Step 6: Fence Adjustment
The setting of the fence is a little more involved. The fence is used to accurately cut pieces of wood length wise. The fence is controlled by the dog or lever at its front. To make an adjustment to the width of your cut lift the lever and the fence will slide side to side. Slightly raise the blade of the saw so you can measure to it. Arch reactors fence has a unusual quark to it in that if the lever is all the way up the fence can become very unsquare to the blade. Simply lowering the lever partially relieves this, so position the fence in the approximate location and lower but do not firm down the lever. This will take most of the angle out of the fence. Another quark that is common to many table saws is that the fence does not naturally stay fully square to the blade. The best practice to correct this is to take measurements from the fence to both the front and back of the blade to make sure they are the same. If the readings are not the same gently rap on the fence with your knuckles at the front or back or the fence until both measurements read your desired width. After both measurements read the desired width, place one hand on top of the fence to hold it in place and with the other firmly snug down the lever.
Step 7: Changing the Blades and Inserts
Arch Reactor has 3 types of blades and 3 types of inserts at our disposal. I will describe the differences and intended uses of the types and then explain how to change them out.
The standard insert is the one that comes with the table saw it can be use for cross and ripping cuts as long as the waste material is sufficiently big enough that it will not fall into the gap and jam. It must be used for cuts requiring the blade angle to be lowered.

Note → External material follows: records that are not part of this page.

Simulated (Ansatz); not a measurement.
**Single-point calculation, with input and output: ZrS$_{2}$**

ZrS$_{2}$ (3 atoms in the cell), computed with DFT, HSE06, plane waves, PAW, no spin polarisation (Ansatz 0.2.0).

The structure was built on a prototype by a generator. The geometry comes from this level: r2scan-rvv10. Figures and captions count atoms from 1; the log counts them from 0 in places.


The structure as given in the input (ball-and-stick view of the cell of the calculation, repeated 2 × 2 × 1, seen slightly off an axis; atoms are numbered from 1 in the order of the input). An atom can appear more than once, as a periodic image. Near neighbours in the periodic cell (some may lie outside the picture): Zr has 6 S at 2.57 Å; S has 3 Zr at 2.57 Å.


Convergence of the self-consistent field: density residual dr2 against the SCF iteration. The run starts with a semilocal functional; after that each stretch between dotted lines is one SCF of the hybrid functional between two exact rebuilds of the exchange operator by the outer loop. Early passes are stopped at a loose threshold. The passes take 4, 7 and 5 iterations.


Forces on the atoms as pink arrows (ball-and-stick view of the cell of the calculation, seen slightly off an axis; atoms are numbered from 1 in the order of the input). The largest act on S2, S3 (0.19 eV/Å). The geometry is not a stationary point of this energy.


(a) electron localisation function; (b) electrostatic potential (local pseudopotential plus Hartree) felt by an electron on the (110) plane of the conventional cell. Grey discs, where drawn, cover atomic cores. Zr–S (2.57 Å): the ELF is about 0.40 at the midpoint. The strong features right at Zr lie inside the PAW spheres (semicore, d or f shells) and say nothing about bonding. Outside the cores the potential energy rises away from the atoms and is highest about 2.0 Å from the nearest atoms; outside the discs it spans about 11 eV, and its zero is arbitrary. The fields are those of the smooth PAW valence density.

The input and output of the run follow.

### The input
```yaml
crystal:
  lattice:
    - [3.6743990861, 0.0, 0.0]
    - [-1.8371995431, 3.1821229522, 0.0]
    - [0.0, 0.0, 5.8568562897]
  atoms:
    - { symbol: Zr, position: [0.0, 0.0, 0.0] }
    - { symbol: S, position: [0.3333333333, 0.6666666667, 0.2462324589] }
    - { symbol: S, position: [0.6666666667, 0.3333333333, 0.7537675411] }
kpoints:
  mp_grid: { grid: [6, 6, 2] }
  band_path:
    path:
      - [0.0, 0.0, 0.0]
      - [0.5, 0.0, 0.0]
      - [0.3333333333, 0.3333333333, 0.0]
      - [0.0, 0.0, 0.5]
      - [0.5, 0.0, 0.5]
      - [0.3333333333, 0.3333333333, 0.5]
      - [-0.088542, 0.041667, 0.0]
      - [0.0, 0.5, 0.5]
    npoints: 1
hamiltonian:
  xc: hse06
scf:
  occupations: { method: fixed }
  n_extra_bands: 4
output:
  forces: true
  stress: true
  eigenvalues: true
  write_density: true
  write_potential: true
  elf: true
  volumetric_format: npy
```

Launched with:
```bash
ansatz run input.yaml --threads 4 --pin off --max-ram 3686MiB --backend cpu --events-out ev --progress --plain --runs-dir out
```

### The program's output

The zero clearance insert is used for vertical cross and ripping cuts, but must be used when the material removed by the cut is thin and could fall into the gap and jam the standard insert. The zero clearance insert cannot be used for cuts requiring the blade angle to be changed.
The final insert is a wide gap model. This insert is intended to be used with the dado blades to allow trenching cuts only. Warning: The dado blades are long enough to hit the insert if the blade height is raised too high. If you are using the dado blades with this insert raise the blades to the desired height and then spin the blades by hand to make sure they clear the front and back of the insert. We are currently working on new inserts to correct this problem.
To remove/change the inserts simply lift on the front using the hole provided or push down in the back to rock the front up. There is a tab at the rear of the insert that tucks under the table.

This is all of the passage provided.